Hello,
Trying to identify the way to split columns to identify the municipality:
Example:
Sint-Willibrordusplein 4 3550 Heusden-Zolder
Henri Horriestraat 31 8800 Roeselare
Dreef 1 3220 De Holsbeek
Arthur Dezangrélaan 17 1950 Kraainem
In the example above I put the municipality in bold. It is always after the 4 digit Belgium postal code.
Do you know how this can be solved? Using Regex?
Thank you!
By the way, Knime is fantastic. Keep the fantastic work!
I recommend to have a look at the Palladian toolkit plugin. It offers a user-friendly Regex Extractor node with instantaneous preview which allows you to build regular expressions for such cases very easily (see here for more details about the recent release).

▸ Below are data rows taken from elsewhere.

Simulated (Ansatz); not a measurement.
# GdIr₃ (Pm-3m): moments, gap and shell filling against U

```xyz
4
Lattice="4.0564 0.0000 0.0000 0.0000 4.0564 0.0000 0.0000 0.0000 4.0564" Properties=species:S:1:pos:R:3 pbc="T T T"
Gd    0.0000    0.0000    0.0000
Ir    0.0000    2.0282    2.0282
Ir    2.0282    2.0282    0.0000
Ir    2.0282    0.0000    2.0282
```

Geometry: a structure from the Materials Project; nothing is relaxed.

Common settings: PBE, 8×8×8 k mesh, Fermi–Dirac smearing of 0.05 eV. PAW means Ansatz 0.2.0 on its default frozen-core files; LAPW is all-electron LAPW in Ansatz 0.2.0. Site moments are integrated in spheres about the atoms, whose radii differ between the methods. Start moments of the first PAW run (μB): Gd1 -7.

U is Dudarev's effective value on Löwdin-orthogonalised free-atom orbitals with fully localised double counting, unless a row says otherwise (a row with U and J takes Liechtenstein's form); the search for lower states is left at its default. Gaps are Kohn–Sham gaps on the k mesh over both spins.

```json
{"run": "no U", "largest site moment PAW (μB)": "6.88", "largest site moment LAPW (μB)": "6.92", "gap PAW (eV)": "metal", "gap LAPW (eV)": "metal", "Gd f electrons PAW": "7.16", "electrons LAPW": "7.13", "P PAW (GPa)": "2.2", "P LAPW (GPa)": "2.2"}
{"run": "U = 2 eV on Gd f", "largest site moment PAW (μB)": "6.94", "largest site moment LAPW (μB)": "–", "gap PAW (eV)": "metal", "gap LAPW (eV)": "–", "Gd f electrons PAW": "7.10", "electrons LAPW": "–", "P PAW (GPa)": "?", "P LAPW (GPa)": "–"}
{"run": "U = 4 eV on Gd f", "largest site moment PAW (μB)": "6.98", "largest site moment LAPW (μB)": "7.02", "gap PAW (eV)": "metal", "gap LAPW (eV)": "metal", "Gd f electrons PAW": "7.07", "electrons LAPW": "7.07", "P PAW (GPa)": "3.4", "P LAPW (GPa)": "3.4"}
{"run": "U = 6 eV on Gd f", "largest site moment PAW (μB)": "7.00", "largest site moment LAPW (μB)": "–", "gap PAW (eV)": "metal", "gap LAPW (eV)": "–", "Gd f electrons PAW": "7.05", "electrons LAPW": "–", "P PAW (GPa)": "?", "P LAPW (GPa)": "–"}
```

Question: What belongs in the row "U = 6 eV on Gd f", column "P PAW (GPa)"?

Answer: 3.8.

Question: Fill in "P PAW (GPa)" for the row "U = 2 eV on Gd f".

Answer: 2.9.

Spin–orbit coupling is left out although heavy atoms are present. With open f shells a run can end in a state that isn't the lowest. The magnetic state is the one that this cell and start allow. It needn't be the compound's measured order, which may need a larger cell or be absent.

Thank you for the clear and useful answer! This Regex Extractor node will for sure be useful in the future. Out of curiosity, once the regex is identified (in our case " .\d{4}\s(?.) ", how can we use it in the “Regex Split” node? I tried with no luck. Thanks again Philipp!
Indeed, with good quotes the RegEx runs smoothly Thank you!
However the result is not as intended. I’m only interested in the Municipality that is what’s after the 4 digit postal code. For line 1, that would be only “Brugge”. Feels we’re almost there!